I spent the 2nd recess with Carmen. Nothing worth-telling. Then...my social studies teacher didn't show up because I wished he tripped while going downstairs...nah, I don't think my wish was granted. But he didn't make it on time, so Fidel gave us the period off...did he?...yeah, yes, he did. I'm sorry, I'm burnt-out right now, I couldn't remember. Then, math again. We're having an exam on friday....hooooooly fuck, I'm sick of math exams.

3rd recess, can't remember what I did. Then, english. The morning was over. What I thought it would be an emotionless day, was becoming a damn stressing cloudy day.

Norman, Head & I agreed to get together during lunch to work on our science project, which by the way is for friday, too. Not to mention the math project. Anyway...I sat on the benches, while waiting for them. It was really sunny and there was only a spot where the sun wasn't getting to. So I sat there. And watched. Watched people. I must have looked pathetic all alone, but I don't give a fuck. It was cool. Well, any of the kids were getting there. BUT, Cory came up and sat next to me. That must have looked really sweet, because on that spot there was space for just two or three people. We talked. For some time. It was interesting. I said I don't get girls. He said he doesn't get girls, either. The way they (sorry, WE) behave and all that shit. We agreed on how uncomfortable is having best friends with boyfriend/girlfriends. Anyway, we'd been talking for some time and some guys sat on another benches and stared at us. They showed Cory a finger. No, not the middle one. The fat one...like saying "way to go, Cory (that's just his nickname)". Logically, he and I, sitting next to each other, while having all that space on the benches looked really...compromising for the both of us. Fuck it, I don't care. I'm giving up on him, too.

Ok, Norm & Head arrived and we worked some. Then the periods in the afternoon...it was for just reading a book I didn't have. I got a partner to read. I left school and got home...thank God. I'm fucking tired out.

So, dad went to buy me that damn book. He and mommy had this conflict because of it, and sometimes you might think why the fuck are they still together? Well, they've been that way for 35 years. And seriously, they love each other.

I started working on some shit. The problem with all that shit is that it's supposed to be done in groups. But here I am, the one who takes all of the responsability. Hey, if you want something well-done, do it by yourself. I know I shouldn't but I must. I'd rather sacrifice myself that sacrifice a good grade because of a useless teenager. Here I was, minding my own bussiness when the guy calls. He starts, yet again. He was telling me what to do (how to masturbate, yet again). He was having a lot of fun while all I was doing was underlining a paragraph for my computer science project. No, that project's for thursday.

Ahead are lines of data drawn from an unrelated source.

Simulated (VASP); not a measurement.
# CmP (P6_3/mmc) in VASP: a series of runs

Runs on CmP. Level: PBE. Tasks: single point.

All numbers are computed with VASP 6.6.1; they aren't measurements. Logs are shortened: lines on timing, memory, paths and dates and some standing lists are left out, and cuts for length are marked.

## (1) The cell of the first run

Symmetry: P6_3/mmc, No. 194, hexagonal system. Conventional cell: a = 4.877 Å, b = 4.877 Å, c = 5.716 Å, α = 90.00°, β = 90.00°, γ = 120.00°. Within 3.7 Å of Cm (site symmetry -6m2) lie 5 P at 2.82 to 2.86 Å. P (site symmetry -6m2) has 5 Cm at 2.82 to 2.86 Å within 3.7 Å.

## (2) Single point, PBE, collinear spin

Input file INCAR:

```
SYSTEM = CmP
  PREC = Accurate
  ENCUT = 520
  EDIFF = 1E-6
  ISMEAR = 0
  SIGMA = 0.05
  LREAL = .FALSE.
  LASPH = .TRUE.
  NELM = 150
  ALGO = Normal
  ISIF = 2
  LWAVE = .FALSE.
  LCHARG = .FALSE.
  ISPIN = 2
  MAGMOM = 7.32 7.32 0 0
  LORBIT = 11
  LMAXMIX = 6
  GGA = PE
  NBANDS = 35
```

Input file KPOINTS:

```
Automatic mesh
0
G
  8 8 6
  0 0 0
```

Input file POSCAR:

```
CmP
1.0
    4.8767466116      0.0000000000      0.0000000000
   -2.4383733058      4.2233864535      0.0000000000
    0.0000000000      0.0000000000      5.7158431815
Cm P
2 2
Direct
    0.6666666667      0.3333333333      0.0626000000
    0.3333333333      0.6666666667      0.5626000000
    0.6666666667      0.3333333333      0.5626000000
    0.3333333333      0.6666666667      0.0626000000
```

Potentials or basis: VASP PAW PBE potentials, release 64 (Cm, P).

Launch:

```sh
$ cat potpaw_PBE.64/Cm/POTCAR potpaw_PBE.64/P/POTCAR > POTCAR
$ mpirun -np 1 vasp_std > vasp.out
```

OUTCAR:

Now, he asks again: Do you want to continue this way?...I'm not going to describe the whole conversation. We basically agreed on nothing and he's calling tomorrow so I'll make him feel..."good". Because it's "his turn" tomorrow. Since when do we take fuckin' "turns"?

Now, the day has come to an end and I'm tired. But I have to read a book. No, that assignment's for wednesday.

Now that I think about it, all of my projects for friday will be presented on thursday...since on friday my classroom (room B) and the classroom of the guy and the motherfuckin' Society (room A) are going to a...some sort of a meeting, to think about the year and our next year as the class of 2002. What a waste. Many of those people won't be next year with us. Specially people from the Society. I didn't follow them today...because I'll have to deal with more than one of its members on friday. Many of us (room B) don't want to go with room A. Because yes, they're the shallow, cool crowd. Another problem is that the guy will be there, like I said before. AND, the place where we're having that meeting, assembly, whatever it is, it's the same fuckin' place where we first met. And I mean we met (close encounters, let's say...but we didn't have sex). That's where I fell in love with him. But seriously, I don't think anything will happen this time around.

Oh, yes...while I was waiting at school for my parental unity to pick me up, I noticed Veronica. I think she was crying. We made eye contact but I ignored her. Though I could have sworn she was crying. It hurt me. I'd lost my "I'll be emotionless" conviction, anyway. But whatever...she's got her Clown to make her happy. I'm history, no matter how many mornings she comes up while I'm the podium and she says that I'm still her priority...the number one on her list.

Ok, I'll go read a book, for Pete's sake. I'm fuckin' tired.